At http://safeguardsdelayed.org, Public Citizen will keep track, on a daily basis, of regulations that have been held up by the U.S. Office of Information and Regulatory Affairs, which reviews all significant safety regulations before they are implemented and has been the source of lengthy delays for numerous important regulations. Although OIRA is supposed to complete its review within 90 days (with one 30-day extension available), regulations have lingered in limbo there for many months, even years. (For our prior discussion of one egregious example from the auto-safety context, see here.)
As of this posting, the new website's "Delay Tracker Dashboard" notes that 23 rules are over the 120-day limit right now. The site also informs us that:
- Rules addressing child nutrition, oil pipeline hazards and discrimination against people with disabilities are among those experiencing the greatest delays.

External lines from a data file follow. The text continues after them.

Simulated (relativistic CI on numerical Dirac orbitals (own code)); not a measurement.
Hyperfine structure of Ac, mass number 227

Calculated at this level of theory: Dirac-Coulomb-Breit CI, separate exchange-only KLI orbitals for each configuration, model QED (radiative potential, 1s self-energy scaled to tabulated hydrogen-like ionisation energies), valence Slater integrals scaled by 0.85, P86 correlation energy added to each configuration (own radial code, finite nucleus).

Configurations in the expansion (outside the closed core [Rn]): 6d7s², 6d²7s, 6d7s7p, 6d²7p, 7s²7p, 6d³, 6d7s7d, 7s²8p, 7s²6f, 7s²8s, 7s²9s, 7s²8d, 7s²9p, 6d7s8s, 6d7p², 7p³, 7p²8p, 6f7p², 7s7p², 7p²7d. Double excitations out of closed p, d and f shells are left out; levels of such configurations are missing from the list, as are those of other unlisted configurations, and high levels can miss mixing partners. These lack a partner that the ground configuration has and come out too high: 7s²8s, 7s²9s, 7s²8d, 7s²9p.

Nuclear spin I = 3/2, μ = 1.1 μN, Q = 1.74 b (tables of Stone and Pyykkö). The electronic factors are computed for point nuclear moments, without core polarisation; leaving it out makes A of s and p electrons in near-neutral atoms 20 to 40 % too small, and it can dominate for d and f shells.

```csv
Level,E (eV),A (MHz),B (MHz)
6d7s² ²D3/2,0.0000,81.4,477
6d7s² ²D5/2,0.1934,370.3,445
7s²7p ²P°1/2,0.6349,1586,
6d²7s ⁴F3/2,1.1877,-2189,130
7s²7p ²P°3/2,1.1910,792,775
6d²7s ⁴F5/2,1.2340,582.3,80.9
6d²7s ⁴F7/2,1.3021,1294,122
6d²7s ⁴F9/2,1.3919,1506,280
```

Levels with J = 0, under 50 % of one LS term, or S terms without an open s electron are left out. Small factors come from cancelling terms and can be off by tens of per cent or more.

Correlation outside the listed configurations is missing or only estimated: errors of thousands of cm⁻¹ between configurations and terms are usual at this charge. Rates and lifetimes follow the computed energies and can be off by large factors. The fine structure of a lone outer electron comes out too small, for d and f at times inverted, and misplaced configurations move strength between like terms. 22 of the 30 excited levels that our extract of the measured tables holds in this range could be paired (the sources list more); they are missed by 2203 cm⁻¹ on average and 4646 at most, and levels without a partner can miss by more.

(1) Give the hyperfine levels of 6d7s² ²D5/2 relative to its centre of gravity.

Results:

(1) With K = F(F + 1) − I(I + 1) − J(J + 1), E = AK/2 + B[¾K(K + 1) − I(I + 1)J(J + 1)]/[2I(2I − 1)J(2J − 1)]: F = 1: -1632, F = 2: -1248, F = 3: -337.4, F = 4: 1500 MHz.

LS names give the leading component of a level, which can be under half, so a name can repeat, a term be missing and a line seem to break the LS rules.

- Regulatory delays have a high price. Recent regulatory delays at OIRA that exceeded the statutory limit cost no less than $12 billion overall. Faster rulemaking could have saved thousands of lives, prevented thousands of injuries and kept millions of Americans from getting sick.
- In 2014, 33 proposed rules were approved without changes, and 24 rules were withdrawn by the agencies from which they originated because OIRA would not approve them.
Hopefully this new tool will enable advocates to shine on light on an underscrutinized and sometimes dysfunctional aspect of the federal regulatory process.